By Ginger Graham and Miranda Guettlein
We have begun a grand adventure!
In 2024, we had over 250,000 guests at Ginger and Baker – that’s a lot of plates, forks, pie slices, carrots and radishes, linens, scuff marks… basically a lot of everything.
One of the many things we try to manage is how much trash we create and boy, is that challenging!
A key part of our trash is food related. All the coffee grounds, potato peels (heavens, we peel a lot of potatoes!), fish skins, lemon wedges and veggie tops. And then there is all the food that our guests don’t eat: steak bones, one bite too much of mashed potatoes, butter leftover from the biscuits (as if). It just ends up being a lot of food waste!
We have long been taking all the veggie, fruit, coffee and prep waste to our farm and composting it there. But as the business grows — and our food waste continues to grow with items we can’t compost on the farm — we turned to Compost Queen for help.
Here’s more on that partnership from Miranda, our talented Teaching Kitchen Coordinator and a passionate gardener and novice composter:
Meet the Compost Queen!

When Ginger and Baker decided to partner with Compost Queen, we got to tour their facility and learn all about their story, processes, and mission. Jamie Blanchard-Poling (the Queen herself) started her composting journey back in 2018, when she discovered a complete lack of food scrap composters in Northern Colorado, so she and her husband, Max, founded Compost Queen.
Composting is always sustainable and regenerative, but they take it even further by donating some of the food that is grown through regenerative farming at their facility to local charities and returning a share of the compost created to their clients.
Expanding Our Compost Program
Here at G&B, where so much of our produce is grown at Jack and Ginger’s farm up the road, this is the perfect arrangement. We’ve always composted food waste to the farm, but with the technology they have at Compost Queen, we’re now able to compost not just produce scraps, eggshells and coffee grounds, but dairy, cooked meat/bones, bread and some paper products. Anything left on guests’ plates can be scraped into the compost bin rather than the garbage, and a portion of the compost created from our food waste goes right back into the next growing season at the farm.
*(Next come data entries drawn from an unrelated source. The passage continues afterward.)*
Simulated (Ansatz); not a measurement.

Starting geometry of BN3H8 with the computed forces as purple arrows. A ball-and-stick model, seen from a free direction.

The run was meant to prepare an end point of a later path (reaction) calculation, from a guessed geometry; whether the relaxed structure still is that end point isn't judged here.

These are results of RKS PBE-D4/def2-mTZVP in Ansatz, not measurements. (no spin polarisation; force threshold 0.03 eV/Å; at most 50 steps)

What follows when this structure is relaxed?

At pickup, they weigh and track how much you compost and the positive environmental effects, which is updated monthly for you to see on the client portal on their website. In the first few months we’ve partnered with them, G&B has diverted over 15,000 pounds of food waste from the landfill and saved nearly 10,000 pounds each of carbon dioxide and methane emissions from being produced.
Compost Queen is also committed to education—all our managers and employees received extensive training and if Compost Queen finds any contaminants, they send a photo back to us to ensure that we all know what can and cannot be composted. Their team is small, so all bins are hand-sorted to ensure that nothing foreign ends up in the compost piles, and they continue to test various paper products and “compostable” packaging to ensure that everything that goes into their final product will be beneficial to the soil.
Residential Partnerships
In addition to partnering with several local businesses, Compost Queen offers residential service, so you can collect your own food waste, have it picked up bi-weekly from your home, and twice a year, can collect your share of finished compost for your garden.

You can also find them at the Larimer’s County Farmer’s Market on Saturdays throughout the summer, and they’re always happy to share compost/gardening tips and have some of their finished compost for sale, in case you happen to pick up a little plant while you’re there as well.
We’re so proud to add Compost Queen to our list of community partners, they’re a perfect fit for our commitment to sustainability, local agriculture, and supporting small businesses in our community.